Dairy cow numbers continue to surge - up 5 per cent in the past year to 6.5 million - while sheep appear to have stabilised at about 31 million.
According to the latest five-yearly agricultural production census, dairy cattle numbers are up more more than a million since the last survey in 2007, while sheep have fallen by 7.3 million.
In 2007, there were nine sheep for every New Zealander, but in 2012 this has dropped to seven.
Strong international demand for dairy products has fuelled the cow increase, according to Statistics NZ agriculture manager Hamish Hill.
He said the extra production from the cows equated to about 370 2-litre bottles of milk a year for everyone in the country.
The milksolids price increased from $4.05 a kilogram in January 2007 to a record high of $7.95 in April 2011. Since then, the milksolid price had dropped, although it is still relatively high at $6.
The value of dairy exports - milk powder, butter, cheese, and casein - had also shot up over the last five years, with exports increasing 72 per cent to $12.5 billion since 2007. Meanwhile, disappointing farm-gate prices for sheep meat between 2007 and 2010, and competition for farm land from the expanding dairy industry, had eroded sheep numbers, Hill said.

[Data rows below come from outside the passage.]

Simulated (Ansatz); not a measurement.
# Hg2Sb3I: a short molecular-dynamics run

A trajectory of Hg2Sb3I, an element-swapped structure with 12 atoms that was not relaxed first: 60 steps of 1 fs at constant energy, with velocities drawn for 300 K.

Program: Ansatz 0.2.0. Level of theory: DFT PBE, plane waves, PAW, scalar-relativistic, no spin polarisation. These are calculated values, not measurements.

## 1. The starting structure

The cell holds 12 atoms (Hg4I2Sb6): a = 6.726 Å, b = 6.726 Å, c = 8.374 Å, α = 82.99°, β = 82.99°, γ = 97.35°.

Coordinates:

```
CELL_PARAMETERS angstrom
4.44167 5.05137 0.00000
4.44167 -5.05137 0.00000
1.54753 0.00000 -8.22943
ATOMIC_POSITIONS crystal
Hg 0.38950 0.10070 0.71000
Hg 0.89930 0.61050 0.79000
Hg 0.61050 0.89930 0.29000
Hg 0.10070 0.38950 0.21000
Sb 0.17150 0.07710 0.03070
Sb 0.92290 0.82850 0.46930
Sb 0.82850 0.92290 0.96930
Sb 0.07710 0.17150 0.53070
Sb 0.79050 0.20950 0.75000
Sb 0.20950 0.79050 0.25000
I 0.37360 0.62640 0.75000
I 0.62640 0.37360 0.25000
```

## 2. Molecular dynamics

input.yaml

The loss of land to dairy was also reflected in a reduction in beef cattle numbers of 3.7 million, down 15 per cent from 2007.
Forestry harvesting continued to outnumber replanting in the past year, even though increased numbers of trees were planted.
During the year, 41,600 hectares of exotic forest were replanted, which was 19 per cent more than the 35,100ha replanted in 2011.
At the same time, 49,600ha were harvested, up 5 per cent on 2011, under strong international demand for New Zealand forestry products.
New planting was 11,600ha, 4400ha more than in 2011, largely due to schemes such as the Afforestation Grant Scheme and the East Coast Forestry Project.
The wine sector had also experienced phenomenal growth over the last 30 years despite a more recent slowdown, Hill said.